Here are five points from his address, which together, add up to as close to an Obama Doctrine on Religion as we've seen:

1. Blasphemy must be tolerated, however intolerable

The idea that the U.S. protects even vile speech, so ingrained in American culture, seems counterintuitive to much of the world. It’s an especially tough concept when speech targets a religion, but Obama argued that restrictions on speech too often become weapons to suppress religion – especially the rights of religious minorities.

2. Religious respect is a two-way street

Obama went on the offensive: If you’re going to denounce intolerance against your own religion, he said, you must also call out those who demean the religion of others.

3. Turn the other cheek

In the wake of riots across the Muslim world sparked by the anti-Muslim film "The Innocence of Muslims," Obama called violence an illegitimate reaction to offensive speech, religious or otherwise.

4. One nation under God

Obama drew on the religious diversity of the U.S. to make his case for tolerance abroad.

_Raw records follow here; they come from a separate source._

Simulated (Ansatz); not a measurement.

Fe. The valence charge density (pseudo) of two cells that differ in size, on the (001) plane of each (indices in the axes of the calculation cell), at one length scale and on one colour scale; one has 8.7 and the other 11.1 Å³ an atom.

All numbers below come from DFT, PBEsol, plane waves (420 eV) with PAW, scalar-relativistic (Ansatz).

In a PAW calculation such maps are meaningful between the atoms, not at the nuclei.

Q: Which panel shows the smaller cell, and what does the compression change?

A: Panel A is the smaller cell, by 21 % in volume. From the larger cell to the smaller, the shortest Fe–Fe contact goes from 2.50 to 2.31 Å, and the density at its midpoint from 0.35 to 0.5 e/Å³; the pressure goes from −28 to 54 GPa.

“We are a country that has welcomed people of every race and religion. We are home to Muslims who worship across our country,” he said. “We understand why people take offense to this video because millions of our citizens are among them.”

5. The danger of extremism

The democratic movements sweeping the Arab world could be derailed by intolerance rooted in religious difference, Obama warned. He made the preservation of the Arab Spring a global responsibility.